Archives for May2013

Scrum vs. Kanban vs. Scrumban: Team Members, Meetings, and Roles

We recently talked about the processes and the structure of agile methodologies, but at the center of the implementation of these methodologies is the team. Therefore, this time we review the differences of the three methodologies – Scrum, Kanban, and Scrumban – with respect to the team members, roles, and interactions.


In Scrum, there are several roles: Product Owner, Scrum Master, and the team itself.

Product owner is responsible for the product vision and priorities – and she is the person who decides which items or user stories are the most important to work on and complete in a sprint. The Scrum Master ensures that the Scrum process is going as agreed, removes any issues in the process and provides leadership with regards to the way it works. The team actually builds and implements the product.

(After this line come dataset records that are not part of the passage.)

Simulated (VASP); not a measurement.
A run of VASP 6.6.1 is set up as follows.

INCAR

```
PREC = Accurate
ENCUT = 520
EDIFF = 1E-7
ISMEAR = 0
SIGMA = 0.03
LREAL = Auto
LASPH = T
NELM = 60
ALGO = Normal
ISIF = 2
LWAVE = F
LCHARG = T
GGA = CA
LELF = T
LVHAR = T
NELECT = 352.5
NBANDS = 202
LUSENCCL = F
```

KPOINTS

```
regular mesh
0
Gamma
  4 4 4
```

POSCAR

Kanban and Scrumban do not have clearly defined roles for team members – so the roles may wary and it is up to the team whether any roles should be used at all.

Team members

Generally, Scrum is a methodology where the team members can be cross-functional. While there is no precise definition on what is cross-functional, the team as a whole should have the skills to complete the work within each iteration. As Scrum is time-limited methodology, it often happens that some team members need to work on several types of tasks in order to complete the work during the sprint – but as mentioned above, the methodology does not explicitly define what is cross-functional.

On the other hand, in Kanban the team members’ specialization or preference to tasks is preferred. Since the work is limited by work in progress, anyone with items in backlog can start working on another item as soon as they are finished with their own – which allows for specialization of the team members.

In Scrumban, the team can be either specialized or cross-functional.


The key difference in ownership is that while Scrum is a team-oriented methodology and is owned by a team, Kanban and Scrumban support multiple team ownership. So, for example in Kanban, different stages of the process can be owned by several teams – such as development team, quality assurance team, and others.


Several meetings are used in Scrum. They are sprint planning, daily scrum, and retrospective.

The sprint planning meeting involves pulling items from the backlog into the sprint and prioritizing the user stories that will be carried out during the sprint.

The daily scrum or stand-up meeting includes a short daily meeting where each member of the team briefly shares what they are working on. The daily scrum typically lasts no more than 15 minutes.

The retrospective reviews the teams progress after each sprint, and discusses ways to improve the process.

In Kanban and Scrumban, meetings are optional. They can be avoided entirely, or agreed upon on a regular or on demand basis.

Short Kaizen events can be done from time to time in order to focus. Kaizen events are defined as short, breakthrough events where employees from several departments or teams examine a problem, propose solutions and implement changes. These events can be used in Kanban and Scrumban from time to time, in order to solve issues or improve the process of work.

Continuous improvement

The approach to continuous improvement prescribes how the team makes changes and improves their work process based on the issues they encounter.

Scrum achieves continuous improvement by using a sprint retrospective meeting after the sprint, and discussing the outstanding issues as well as improvements to the way to work.

In Kanban and Scrumban, continuous improvement is optional. However, as mentioned above, short Kaizen events can be used for this purpose as well.

The next time we will be reviewing a few other differences between Scrum, Kanban, and Scrumban – including boards, rules, and who should use which methodology.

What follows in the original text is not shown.